Venezuelan Lawmakers Against Their President: Is Petro Illegal?
The Government Says Petro to be Sold to Private Exchanges
Even though it seemed that the initial coin offering pre-sale for Venezuela’s high-profile Petro cryptocurrency has been a success, one of Venezuela’s two opposing lawmaking bodies has ruled that the country’s issuance of a national cryptocurrency is illegal under domestic law.
We already talked about possibilities that Petro could be illegal. President Maduro’s government isn’t really “liked” with domestic population. The country’s rate of hyperinflation is currently running at more than 5,000% a year. The people in the country are hungry and it’s obvious that the government is trying to fox things. Maduro announced an increase in the national food voucher program, the minimum wage and wage tables. The announcement of a 67 percent increase in the voucher program and 58 percent increases to the minimum wage and wage tables.
However, it seems clear that the opposition wants to take lead. In their opinion, creation of the Petro was illegal.
On the other hand, Venezuelan Vice-President Tareck El Aissami announced that the country’s Dicom foreign exchange will begin auctioning Petro, to private companies. “The Petro is going to be auctioned on Dicom,” El Aissami said.
BBH: Petro is just a fraud
“Because it appears to be a form of debt, they claim it must be approved by the legislature,” states at Brown Brothers Harriman report. They were also noting that the project is a fraud and a threat to potential investors.
In a public statement, the group’s members were against the sale, which is said to have already raised $735 million. Bear in mind, just last week, president Maduro said that “the Petro will influence the future of the economy, production, commerce and finances in our region, in South America and the Caribbean.” He also said the offers were made by 87,284 internet users, of which 3,523 are legally registered companies and more than 83 thousand are individuals interested in investing in the cryptocurrency.

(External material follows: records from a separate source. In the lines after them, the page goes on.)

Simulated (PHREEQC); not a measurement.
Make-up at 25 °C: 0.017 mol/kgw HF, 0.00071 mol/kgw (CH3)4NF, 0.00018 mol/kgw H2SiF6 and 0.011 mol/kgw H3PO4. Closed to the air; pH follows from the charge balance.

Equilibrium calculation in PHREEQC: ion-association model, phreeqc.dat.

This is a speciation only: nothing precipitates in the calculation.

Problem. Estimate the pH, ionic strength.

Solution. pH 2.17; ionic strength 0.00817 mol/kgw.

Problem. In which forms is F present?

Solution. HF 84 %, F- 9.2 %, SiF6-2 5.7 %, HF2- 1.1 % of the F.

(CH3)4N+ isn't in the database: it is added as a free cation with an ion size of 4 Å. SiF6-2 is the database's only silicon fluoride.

“I call for no one to doubt the Petro. The Petro is the future of the cryptocurrency monetary system and Venezuela is on the lead. It’s the first country to create a digital coin, a state-backed cryptocurrency,” said Maduro.
The move came amid a plunge in the value of the bolivar against the U.S. dollar, and after the government issued a new 100,000-bolivar note. Rapid inflation of the bolivar has led to a surge in consumer prices that has exacerbated the crisis there.
Maduro’s pivot away from the U.S. dollar comes after the recent spectacular rise of bitcoin, which has been fueled by signs that the digital currency is slowly gaining traction in the mainstream investment world.
Maduro also approved the creation of a BlockchainBase observatory to oversee the development and rollout of the new cryptocurrency.
Bitcoin has a strong following among Venezuelans seeking to bypass government regulations or make purchases online, including purchases of illicit contraband. Many early adopters of the cryptocurrency used the country’s subsidized electricity to mine bitcoin with little-to-no overhead, generating hundreds of dollars from the socialist energy grid – as well as the attention of law enforcement.